Blank Banshee: The Anonymous Internet Sensation in Our Vicinity [Interview]
Photo: Lindsay's Diet
The internet has seen its fair share of aesthetic trends throughout the last decade, as far back as the scene and emo kids on myspace - trends which seemed to disappear from the internet just as mysteriously as the site they became famous on. Nowadays, genres such as witch house, seapunk, and cloud rap are only a few of the bizzare names you'll hear and see discussed around the internet, typically accompanying hashtags like #sadboys and #badvibes and adorned with shitty 3D renderings of wingdings and japanese characters. Vaporwave is a standout of these subcultures, and with no real distinct origin, it's as if vaporwave appeared one day and took over. The earliest forms of vaporwave originated in the early 2010's through "weird" tumblr blogs filled with poorly rendered mid-90's computer graphics, washed out pastel palettes and Japanese aesthetics. Glitch art involving mescaline-fueled tropical landscapes layered with chopped and screwed smooth jazz songs became tagged as vaporwave as the word itself built its own meaning in its aesthetic. One half of 'vaporware' - or, tech products that are announced commercially but never actually make the shelves - the other half, a play on the Marxist concept of waves: a cultural and ideological shift in rhetoric.

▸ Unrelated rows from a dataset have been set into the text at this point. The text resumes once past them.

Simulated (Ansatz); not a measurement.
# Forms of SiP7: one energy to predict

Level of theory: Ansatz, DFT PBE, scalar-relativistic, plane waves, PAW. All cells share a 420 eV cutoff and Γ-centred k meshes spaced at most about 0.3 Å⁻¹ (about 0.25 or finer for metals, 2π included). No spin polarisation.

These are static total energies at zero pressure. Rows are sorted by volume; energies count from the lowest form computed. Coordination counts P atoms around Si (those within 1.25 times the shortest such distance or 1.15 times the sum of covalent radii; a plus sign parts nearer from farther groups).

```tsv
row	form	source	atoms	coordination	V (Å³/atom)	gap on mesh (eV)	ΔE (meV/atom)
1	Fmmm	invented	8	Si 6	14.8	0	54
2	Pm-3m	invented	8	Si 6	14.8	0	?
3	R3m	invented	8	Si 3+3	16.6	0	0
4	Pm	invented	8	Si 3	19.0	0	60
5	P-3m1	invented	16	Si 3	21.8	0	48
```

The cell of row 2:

As vaporwave matured into it's own entity of art, aesthetics, music and animations, the intentions of the movement started to get questioned as the style became more mainstream. A discourse of anti-capitalism and critique of consumer culture began to become attached to vaporwave, and emphasis that since it's currently one of the largest instances of globalism in internet culture, the genre began to tear itself apart towards the end of 2012. With creatives split between the political discourse and the nostalgic aesthetic, it became apparent that the genre wasn't going to last much longer due to most creatives losing interest in the stagnation.
Enter Blank Banshee: An anonymous producer based in Vancouver, Blank Banshee's debut album Blank Banshee 0 emerged enigmatically in late 2012 among the saturated #vaporwave soundcloud and bandcamp marshes. However, instead of the typical looping pitch-shifted Diana Ross samples and reverb-stuffed synth drones that crowded the sound at the time, Blank Banshee approached the genre with a beat-forward production style. Edgy trap hihats sizzle forward aggressively while Windows 98 boot samples shimmer like ice overhead. Misty 808s lumber behind Donkey Kong 64 soundtrack cuts. The usual Xanax fog of vaporwave hangs in the air, but instead of leaving you feeling stuffy and confused, Blank Banshee pulls you through the mist into a virtual reality that belongs inside a Mac laptop. Underwater.
Blank Banshee's latest, released October 10th, is a maturation of his signature sound. MEGA contains more vocal samples cut and spliced among icy-crisp keyboard arpeggios that highlight a much more grounded and ethereal online universe, and less ambient, contemplative spaces that normally punctuated his former releases means for a visceral, emotional and even primal voyage through a sound that is gilded in the sound of contemporary anxiety. Tracks like Web Ring sample mysterious angelic chants among cold, calculated mechanical whirrs and beeps, juxtaposing the uncomfortable beauty of today's modern tech with the melodic hymns of thousands of years past. Gunshots is part bedside heartbreak confessional, part high speed chase through a series of shadowy, rain slicked alleys set in a nameless dystopian city. Cerulean feels like a Final Fantasy 10 OST B-side colliding with a late 90's RnB beat machine. Blank Banshee's music is accompanied by visuals that can be found online, and are often projected on screens throughout his live sets. The music feels more like the soundtrack to a computer hacking, with progressions through movements that swell with samples at times and descend into deep, murky drones the next. When joined with 3D renders of shopping malls and glitching oases, it's hard not to be transported into an artifical world inside a computer that's permanently trapped in 1999. "I think it heavily stimulates people’s imagination and generates a lot of conversation and that’s a good thing." He muses on these references, which include muzak, mall soundtracks, and relaxation tapes. "Boring music doesn’t do that."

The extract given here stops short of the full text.